Theory of excitonic spectra and entanglement engineering in dot molecules

TL;DR

This paper investigates the excitonic spectra and entanglement in vertically stacked InGaAs/GaAs quantum dots, revealing complex effects of strain, geometry, and band mixing on optical activity and entanglement, with implications for quantum information applications.

Contribution

It introduces a correlated pseudopotential approach to analyze excitonic states and entanglement in dot molecules, highlighting effects overlooked by previous models.

Findings

All four lowest excitonic states are optically active at small interdot distances.

Entanglement of exciton wavefunctions is highly sensitive to interdot separation.

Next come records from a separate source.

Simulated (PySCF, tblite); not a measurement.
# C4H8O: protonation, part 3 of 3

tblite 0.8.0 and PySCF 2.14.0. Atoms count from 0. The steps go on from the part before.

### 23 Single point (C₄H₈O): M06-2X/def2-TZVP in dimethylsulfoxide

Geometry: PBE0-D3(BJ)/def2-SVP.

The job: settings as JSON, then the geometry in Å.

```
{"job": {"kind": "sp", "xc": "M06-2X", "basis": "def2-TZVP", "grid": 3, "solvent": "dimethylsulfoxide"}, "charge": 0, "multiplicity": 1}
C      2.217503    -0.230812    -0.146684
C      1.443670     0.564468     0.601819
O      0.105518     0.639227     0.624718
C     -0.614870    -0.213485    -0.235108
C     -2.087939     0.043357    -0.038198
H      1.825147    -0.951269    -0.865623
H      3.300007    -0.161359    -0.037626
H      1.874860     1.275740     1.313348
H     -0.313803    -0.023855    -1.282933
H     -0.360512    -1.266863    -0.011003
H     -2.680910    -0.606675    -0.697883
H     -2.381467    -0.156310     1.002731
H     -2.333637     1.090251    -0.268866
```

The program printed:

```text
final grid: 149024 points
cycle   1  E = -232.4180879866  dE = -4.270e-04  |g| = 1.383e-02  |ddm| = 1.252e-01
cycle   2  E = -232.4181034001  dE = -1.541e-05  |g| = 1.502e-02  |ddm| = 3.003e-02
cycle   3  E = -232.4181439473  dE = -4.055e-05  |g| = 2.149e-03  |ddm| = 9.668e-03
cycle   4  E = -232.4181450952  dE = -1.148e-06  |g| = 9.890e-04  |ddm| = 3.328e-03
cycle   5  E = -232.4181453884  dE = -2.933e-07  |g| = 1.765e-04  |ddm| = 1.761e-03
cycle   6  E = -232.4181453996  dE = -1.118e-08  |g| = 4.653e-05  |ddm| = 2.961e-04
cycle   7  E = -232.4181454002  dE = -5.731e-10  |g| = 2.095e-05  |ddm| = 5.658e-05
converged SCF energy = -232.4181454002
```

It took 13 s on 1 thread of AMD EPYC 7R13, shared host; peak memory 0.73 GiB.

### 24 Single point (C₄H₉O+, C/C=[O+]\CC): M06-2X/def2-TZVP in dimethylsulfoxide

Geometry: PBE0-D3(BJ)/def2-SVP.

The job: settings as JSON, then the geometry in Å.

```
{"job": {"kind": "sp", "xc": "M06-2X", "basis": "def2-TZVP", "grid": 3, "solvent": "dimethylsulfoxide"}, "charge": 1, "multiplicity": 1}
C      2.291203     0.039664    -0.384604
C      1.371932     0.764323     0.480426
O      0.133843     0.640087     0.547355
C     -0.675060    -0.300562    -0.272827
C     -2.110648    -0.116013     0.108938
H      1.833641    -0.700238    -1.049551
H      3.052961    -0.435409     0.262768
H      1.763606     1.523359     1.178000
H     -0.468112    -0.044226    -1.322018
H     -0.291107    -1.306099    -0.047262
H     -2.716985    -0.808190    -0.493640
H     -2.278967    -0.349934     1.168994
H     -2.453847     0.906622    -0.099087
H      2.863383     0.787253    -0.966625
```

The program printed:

Strategies for spectroscopic identification and maximization of exciton entanglement are proposed.

Abstract

We present results of correlated pseudopotential calculations of an exciton in a pair of vertically stacked InGaAs/GaAs dots. Competing effects of strain, geometry, and band mixing lead to many unexpected features missing in contemporary models. The first four excitonic states are all optically active at small interdot separation, due to the broken symmetry of the single-particle states. We quantify the degree of entanglement of the exciton wavefunctions and show its sensitivity to interdot separation. We suggest ways to spectroscopically identify and maximize the entanglement of exciton states.